Federal Court Of Appeal Issues Two Decisions On The Copyright Act's "Making Available" Right
Published date | 16 June 2020 |
Author | Mr David Bowden |
Subject Matter | Intellectual Property, Media, Telecoms, IT, Entertainment, Mobile & Cable Communications, Copyright |
Law Firm | Clark Wilson LLP |
On June 5, 2020, the Federal Court of Appeal ("FCA") released two decisions that involve the applicability of the "making available right" ("MAR", also known as the "making available provision") under section 2.4(1.1) of the Copyright Act. Both appeals involve tariffs for sound recordings sought by the collective societies that administer rights on behalf of owners of copyright in sound recordings, namely SOCAN, which administers communication rights, and CMRRA-SODRAC, which administers the right to make reproductions.

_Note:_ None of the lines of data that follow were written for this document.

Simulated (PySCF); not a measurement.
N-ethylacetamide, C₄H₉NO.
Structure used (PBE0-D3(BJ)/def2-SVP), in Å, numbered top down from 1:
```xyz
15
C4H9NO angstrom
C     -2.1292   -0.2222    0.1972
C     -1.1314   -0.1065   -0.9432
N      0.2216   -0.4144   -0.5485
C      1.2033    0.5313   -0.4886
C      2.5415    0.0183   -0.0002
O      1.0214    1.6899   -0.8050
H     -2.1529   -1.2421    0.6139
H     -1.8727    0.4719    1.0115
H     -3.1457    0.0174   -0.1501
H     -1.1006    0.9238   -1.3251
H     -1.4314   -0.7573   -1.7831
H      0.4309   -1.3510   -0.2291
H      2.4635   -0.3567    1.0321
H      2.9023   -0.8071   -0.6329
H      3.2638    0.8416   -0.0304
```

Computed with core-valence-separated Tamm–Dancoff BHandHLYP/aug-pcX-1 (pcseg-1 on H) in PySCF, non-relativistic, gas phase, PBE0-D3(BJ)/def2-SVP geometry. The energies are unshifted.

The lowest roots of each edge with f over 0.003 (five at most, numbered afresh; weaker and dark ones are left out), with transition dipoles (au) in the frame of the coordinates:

By way of background, the decisions under appeal were decided after the Supreme Court of Canada's "pentalogy" of copyright cases, released in 2012. One of these decisions, Entertainment Software Association v SOCAN, 2012 SCC 34 ("ESA v SOCAN #1"), held that the download of a computer file that contains a sound recording does not constitute a "communication to the public by telecommunication" of that sound recording, and therefore tariff fees for communication rights were not applicable to such downloads.
A few days before this decision was issued, the Copyright Act was amended to include the MAR, which was mandated by Canada's obligations under WIPO Copyright Treaties. This new provision reads as follows:
For the purposes of this Act, communication of a work or other subject-matter to the public by telecommunication includes making it available to the public by telecommunication in a way that allows a member of the public to have access to it from a place and at a time individually chosen by that member of the public.
SOCAN applied to the Copyright Board to certify a tariff covering the act of uploading files containing sound recordings to a person's servers and making them available to consumers, whether by stream, download, or otherwise. The application turned on whether the new MAR created a new act that could attract royalties, effectively rendering ESA v SOCAN #1 irrelevant. The Copyright Board ruled that it did. More, the Copyright Board's interpretation of the MAR effectively created two tariff triggering events for some commercial activities: the act of making a file available for streaming, and the act of streaming it itself.
In Entertainment Software Assoc. v. SOCAN, 2020 FCA 100 ("ESA v SOCAN #2"), the FCA quashed the Board's decision. The FCA found errors in both the interpretive approaches adopted by the Board in...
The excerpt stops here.